There is nothing so difficult, or so splendidly addicting, as writing about writing.
I have known that I loved writing for what feels like a very long time. I remember working on my first story, involving a girl who (somehow) absorbed a rainbow and is then pursued across the globe by a malignant individual who seeks (again, somehow) to snatch the rainbow from her. While my affinity for fantasy clearly got the better of me for this tale, what I remember most is coming home every day after school, sitting down at the transparent-topped coffee table, and working on it. There was such a tremendous, productive pride in that simple consistency, and especially in seeing it come to fruition as a finished product. And so, I wrote my first story, around the same time as landmarks like mastering the jacket zipper and counting to 100. And just as these other undertakings were fundamental tasks inextricable from the patterns of everyday life, so too did writing become for me.
I could hardly express the impact that poetry, which I still consider the most raw, potent form of written expression, and journaling, which has evolved from a mere transcription of events to an uplifting experience that restores order to your thoughts, have had on my wellbeing. But I can say that I have learned two tenets about it. One: writing is hard. And, two: writing gets easier. And in these two seemingly mutually exclusive statements is nearly all of what you need to know about writing.
There is almost always some level of struggle when sitting down to that blank page – scouring the mind’s reserves for that right word, pacing the balance beam between confident, idiosyncratic voice and arrogant impetuosity. And yet, with practice, while the process still retains its nature, you will find yourself more adapted to take up its gauntlet.

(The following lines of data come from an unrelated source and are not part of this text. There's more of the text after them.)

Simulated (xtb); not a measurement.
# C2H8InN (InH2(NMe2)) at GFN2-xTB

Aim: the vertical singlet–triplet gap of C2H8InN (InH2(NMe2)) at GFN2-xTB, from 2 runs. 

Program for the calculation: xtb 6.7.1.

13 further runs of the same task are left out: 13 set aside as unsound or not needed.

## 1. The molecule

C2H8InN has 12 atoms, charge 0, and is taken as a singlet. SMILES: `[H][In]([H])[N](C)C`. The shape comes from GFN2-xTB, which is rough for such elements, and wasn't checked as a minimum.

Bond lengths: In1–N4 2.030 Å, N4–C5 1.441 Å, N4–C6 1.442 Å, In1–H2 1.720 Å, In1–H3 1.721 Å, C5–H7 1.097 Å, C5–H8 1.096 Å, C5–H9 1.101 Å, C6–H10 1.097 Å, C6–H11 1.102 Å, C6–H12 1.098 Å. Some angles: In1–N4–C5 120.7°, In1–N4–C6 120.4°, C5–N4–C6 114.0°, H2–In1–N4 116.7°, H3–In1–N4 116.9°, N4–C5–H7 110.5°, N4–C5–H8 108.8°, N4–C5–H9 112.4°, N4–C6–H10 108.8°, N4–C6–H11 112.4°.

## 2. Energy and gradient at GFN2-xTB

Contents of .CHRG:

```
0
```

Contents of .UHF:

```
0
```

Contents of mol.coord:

But why put yourself at the mercy of such a thorny undertaking with dubious advantages in the first place? I know from times when I heeded such objections that making the effort does make a difference. Short-lived as those times were, they were among the worst of my life. Not for the events they contained, but for the silence – or rather the muteness – of the mind, for it could have responded, could have lent perspective and insight and even drawn to the very pebble the description of the best path of action forward, but it was never permitted to part its lips. From this, I learned another tenet: writing helps. In some miraculous way, writing takes the base, inconsequential flotsam our lives are suffocating in and sweeps it away – thus clearing space for us to breathe, to sculpt our own responses that strengthen us by countering this inundation. Writing transforms us, transports us, changes us even as it makes us able to change the lives of others. I would give so much to show skeptics that this is what writing truly is – not some boring drudgery engineered as the ultimate torture method. Beyond the beauty of its final product, and its source of pride and inspiration for yourself and others, it also sets ripples of improvement in motion within ourselves.
One last tenet is that – for me, at least – writing is a necessity. I’m not talking about workforce requirements – I mean for having a worthwhile life. I believe that everyone has a purpose, a passion that each of us are uniquely fitted to pursue, and that for every moment we have, we must work and strive continually towards it. It is something within us that is asking, pleading, demanding to do its own part, however small, in changing the balance in the world even a notch toward goodness. For me, that gift and obligation is writing. And while I know that many far from share this positive view of the activity, it would be my privilege to prove what writing can be and to show others – especially young people bursting with imagination, who have so much to benefit from self-reflection and expression – that they, too, are both capable and deserving of the joy and challenge it brings.